Papiya Chakravati gave a very entertaining presentation on how they use totally independent data marts for delivering business analytics very responsively to their customers at the Australian Sports Commission. It is astonishing how many non-integrated data sources they have to deal with. Getting that all integrated into an EDW would take forever, but it will be even  more interesting to see what happens when the set of independent data marts exceed that manageable threshold. Another successful quick win, not necessarily sustainable?

Dr Neil Fraser of Macquarie University gave a very insightful and stimulating presentation on innovative and cost-effective approaches for business analytics. He covered Big Data, cloud computing, new types of analytics and open source platforms based on the experience he has gained through managing the structured data as well as the mass of unstructured and multi-structured data at the university.

During the panel discussion at the end of the first day, Robert Hillard and Peter Missen (of Telstra) addressed various topics, from a view of the employee’s work area as it is expected to be in 2020, through to the BI wish list of today/tomorrow, covering the impact of Big Data on organisations today, the viability of the cloud, and many more stimulating discussion points.
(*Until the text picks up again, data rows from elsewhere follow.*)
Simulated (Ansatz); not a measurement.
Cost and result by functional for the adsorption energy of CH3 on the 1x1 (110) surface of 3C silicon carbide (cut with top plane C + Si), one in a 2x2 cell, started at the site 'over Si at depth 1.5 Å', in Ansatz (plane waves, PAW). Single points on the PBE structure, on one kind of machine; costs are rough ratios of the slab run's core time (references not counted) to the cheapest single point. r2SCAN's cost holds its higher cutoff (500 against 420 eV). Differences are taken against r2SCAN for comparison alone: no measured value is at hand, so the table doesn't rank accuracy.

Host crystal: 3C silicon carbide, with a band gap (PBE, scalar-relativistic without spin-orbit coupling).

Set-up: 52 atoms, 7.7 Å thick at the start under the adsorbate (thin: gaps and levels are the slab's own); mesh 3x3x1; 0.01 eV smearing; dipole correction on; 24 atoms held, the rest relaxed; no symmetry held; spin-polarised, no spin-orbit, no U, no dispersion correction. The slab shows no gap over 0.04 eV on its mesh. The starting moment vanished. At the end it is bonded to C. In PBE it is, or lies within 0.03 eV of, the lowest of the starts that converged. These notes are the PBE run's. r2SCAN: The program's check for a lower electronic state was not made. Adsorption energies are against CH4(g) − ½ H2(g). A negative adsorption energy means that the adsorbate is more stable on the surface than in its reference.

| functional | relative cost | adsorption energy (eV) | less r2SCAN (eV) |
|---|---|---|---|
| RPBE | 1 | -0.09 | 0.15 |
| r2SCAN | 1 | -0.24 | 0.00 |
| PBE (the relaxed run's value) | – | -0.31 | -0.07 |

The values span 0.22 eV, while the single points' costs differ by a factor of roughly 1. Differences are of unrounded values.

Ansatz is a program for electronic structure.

The second day I attended the workshop on anomaly detection and risk analysis by professor Longbing Cao of the University of Technology Sydney, where they do very interesting industry-partnered research at the Institute of Advanced Analytics. Anomaly and risk detection has an application in almost every organisation, especially with more and more increasing regulatory compliance legislations.

Although the conference had a relatively small audience, the presentations were of a high calibre and the discussions were very stimulating.